Using the 2D API and some simple tricks you can exploit the GPUs power to speed up Javascript.
Difference
To find an image you need to compare the pixels you are looking for (A) against the pixels in the image (B). If the difference between the Math.abs(A-B) === 0 then the pixels are the same.
A function to do this may look like the following
function findDif(imageDataSource, imageDataDest, xx,yy)
const ds = imageDataSource.data;
const dd = imageDataDest.data;
const w = imageDataSource.width;
const h = imageDataSource.height;
var x,y;
var dif = 0;
for(y = 0; y < h; y += 1){
for(x = 0; x < w; x += 1){
var indexS = (x + y * w) * 4;
var indexD = (x + xx + (y + yy) * imageDataDest.width) * 4;
dif += Math.abs(ds[indexS]-dd[indexD]);
dif += Math.abs(ds[indexS + 1]-dd[indexD + 1]);
dif += Math.abs(ds[indexS + 2]-dd[indexD + 2]);
}
}
return dif;
}
var source = sourceCanvas.getContext("2d").getImageData(0,0,sourceCanvas.width,sourceCanvas.height);
var dest = destinationCanvas.getContext("2d").getImageData(0,0,destinationCanvas.width,destinationCanvas.height);
if(findDif(source,dest,100,100)){ // is the image at 100,100?
// Yes image is very similar
}
Where the source is the image we are looking for and the dest is the image we want to find it in. We run the function for every location that the image may be and if the result is under a level then its a good chance we have found it.
But this is very very slow in JS. This is where the GPU can help.
Using the ctx.globalCompositeOperation = "difference"; operation we can speed up the process as it will do the difference calculation for us
When you render with the comp operation "difference" the resulting pixels are the difference between the pixels you are drawing and those that are already on the canvas. Thus if you draw on something that is the same the result is all pixels are black (no difference)
To find a similar image in the image you render the image you are testing for at each location on the canvas that you want to test for. Then you get the sum of all the pixels you just rendered on, if the result is under a threshold that you have set then the image under that area is very similar to the image you are testing for.
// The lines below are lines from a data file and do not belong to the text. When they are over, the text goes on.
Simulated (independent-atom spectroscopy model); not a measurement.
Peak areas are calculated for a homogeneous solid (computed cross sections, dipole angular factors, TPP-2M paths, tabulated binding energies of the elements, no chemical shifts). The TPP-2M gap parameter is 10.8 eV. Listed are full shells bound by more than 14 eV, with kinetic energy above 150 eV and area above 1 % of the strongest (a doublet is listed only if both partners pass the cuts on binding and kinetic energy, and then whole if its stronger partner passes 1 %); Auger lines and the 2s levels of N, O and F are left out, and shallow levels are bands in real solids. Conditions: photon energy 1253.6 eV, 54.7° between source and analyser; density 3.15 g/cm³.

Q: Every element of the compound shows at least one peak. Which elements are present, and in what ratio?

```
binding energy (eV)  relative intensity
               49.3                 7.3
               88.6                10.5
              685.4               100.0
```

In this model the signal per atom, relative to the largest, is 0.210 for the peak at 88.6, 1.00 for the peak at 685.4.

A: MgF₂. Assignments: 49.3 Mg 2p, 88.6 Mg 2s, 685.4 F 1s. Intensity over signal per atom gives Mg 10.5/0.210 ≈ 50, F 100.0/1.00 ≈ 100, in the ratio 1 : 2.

But we still need to count all the pixels one by one.
A GPU mean function
The comp op "difference" already does the pixel difference calculation for you, but to get the sum you can use the inbuilt image smoothing.
After you have rendered to find the difference you take that area and render it at a smaller scale with ctx.imageSmoothingEnabled = true the default setting. The GPU will do something similar to an average and can reduce the amount of work JS has to do by several orders of magnitude.
Now instead of 100s or 1000s of pixels you can reduce it down to as little at 4 or 16 depending on the accuracy you need.
An example.
Using these methods you can get a near realtime image in image search with just the basic numerical analysis.
Click to start a test. Results are shown plus the time it took. The image that is being searched for is in the top right.
//------------------------------------------------------------------------
// Some helper functions
var imageTools = (function () {
var tools = {
canvas(width, height) { // create a blank image (canvas)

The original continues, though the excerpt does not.